Clark Ashton Smith’s The Treader of the Dust, one of the last stories published in his lifetime, appeared in the August 1935 issue of Weird Tales. The author would go on to publish only a few more stories before shifting his attention away from fiction and poetry writing to sculpture and painting. His marvelously dark and distinctive work was created in a short span of about six years, after which his intensity as a writer dimmed like the dwindling red sun overhanging his imaginary continent of Zothique.
A few
years before the publication of The
Treader of the Dust, Smith had experienced considerable frustration with
Hugo Gernsback, at that time the publisher of Wonder Stories, whom he later had to sue for nearly $1000 owed him.

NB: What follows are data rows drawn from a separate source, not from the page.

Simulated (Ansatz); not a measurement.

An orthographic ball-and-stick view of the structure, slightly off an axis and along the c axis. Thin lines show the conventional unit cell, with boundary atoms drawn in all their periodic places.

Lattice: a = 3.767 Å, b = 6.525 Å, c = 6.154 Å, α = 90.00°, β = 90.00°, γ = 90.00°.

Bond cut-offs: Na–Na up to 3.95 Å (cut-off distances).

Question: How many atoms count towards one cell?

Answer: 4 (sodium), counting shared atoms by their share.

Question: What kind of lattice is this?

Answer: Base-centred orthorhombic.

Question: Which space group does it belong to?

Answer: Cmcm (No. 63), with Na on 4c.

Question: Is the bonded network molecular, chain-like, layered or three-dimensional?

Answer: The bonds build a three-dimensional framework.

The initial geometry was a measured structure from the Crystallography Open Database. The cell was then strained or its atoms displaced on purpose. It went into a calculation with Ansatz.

Following the initial success of his
first “Captain Volmar” story, Marooned in
Andromeda (1930), Gernsback complained that Smith’s second story in the proposed
series, The Red World of Polaris
(2003), was too slow, lacked a plot, and needed more action.
In a
letter to Clark Ashton Smith, dated January 29, 1932, H.P. Lovecraft commiserated
with his colleague about the increasing demand for conflict, movement and
faster paced story lines:
You
certainly succeed in preserving the pictorial quality despite the omnipresent
demand for “eckshun”, & are exceedingly fortunate in being able to bridge
the gulf. Whether I could do the same is
very doubtful…The most I can subjectively realise in the field of “eckshun” is the
phenomenon of flight & pursuit—especially of the sort in which
the quarry does not quite see or identify that which is pursuing. To have my “hero” turn on his intangible nemesis
& stage a wholesale slaughter in the Robert E. Howard fashion would be
beyond the powers of my imagination.
Smith
grudgingly made some revisions in The Red
World of Polaris to accommodate the magazine, but the story did not see
publication in his lifetime. Smith’s
foray into science fiction, at first filled with hope and excitement, was ultimately
a disappointment. (See also With
Captain Volmar, Somewhere Near Andromeda and Tloong
vs. Murm on the Red World.) According
to S.T. Joshi, it was probably the passing of his mother—in the same year The Treader of the Dust was published—as
well as the deaths of his father and his
close colleague H.P. Lovecraft, both in 1937, that led to the rapid decline of
Smith’s written output by the mid to late 1930s.
In this
context, The Treader of the Dust is
both eerie and sad, ably capturing the author’s state of mind at this point in
his life. More a nightmarish prose poem
than a story, it seems to personify—in the entity called Quachil Uttaus—the relentless
and inescapable approach of aging, deterioration and death. John Sebastian, an occult scholar, has
recently fled his home in order to “exorcise the dim, bodiless legion of his
fears”. However, he manages to overcome his
ambivalence and return to the house at dusk.
Drawn
like a moth to a now guttering flame, Sebastian is alarmed by the excessive dust
and decay that have afflicted his personal possessions, despite his absence of
only a few days. His faithful servant is
unaccountably missing. As his panic increases—and the sun literally sets—he
tries to reassure himself with realistic explanations for the weird condition
of his residence. His moth-like path
takes him to his study, where his copy of the dreaded tome, The Testaments of Carnamagos lies open
to a very problematic passage.
Set in
contemporary setting, The Treader of the
Dust is interesting because of its use of realistic detail to depict the
approach of the otherworldly Quachil Uttaus, which may be a deity, an
extraterrestrial, or even an avatar of good old death. Perhaps at this time Smith was moving away
from his more familiar dark fantasy to develop a kind of psychological realism. A similar style can be seen in Smith’s Genius Loci (1933), and especially in The Face by the River, written in 1930
but published posthumously. (See also When
Your Genius Loci is a Spiritus Malus and Don’t
Take Me to the River) The theme of decadence, which runs throughout much of
Smith’s work, seems especially condensed in this story from late in his career,
and must have been acutely felt by the author himself.
********************
We
could ask this question about Clark Ashton Smith, Robert E. Howard, and H.P.
Lovecraft: what if these three masters had survived the 1930s, both physically
and artistically, had managed to make the transition to more realistic, more
scientific, more lucrative fiction, found better editors and publications,
(ones their work deserved), had gone on to Hollywood…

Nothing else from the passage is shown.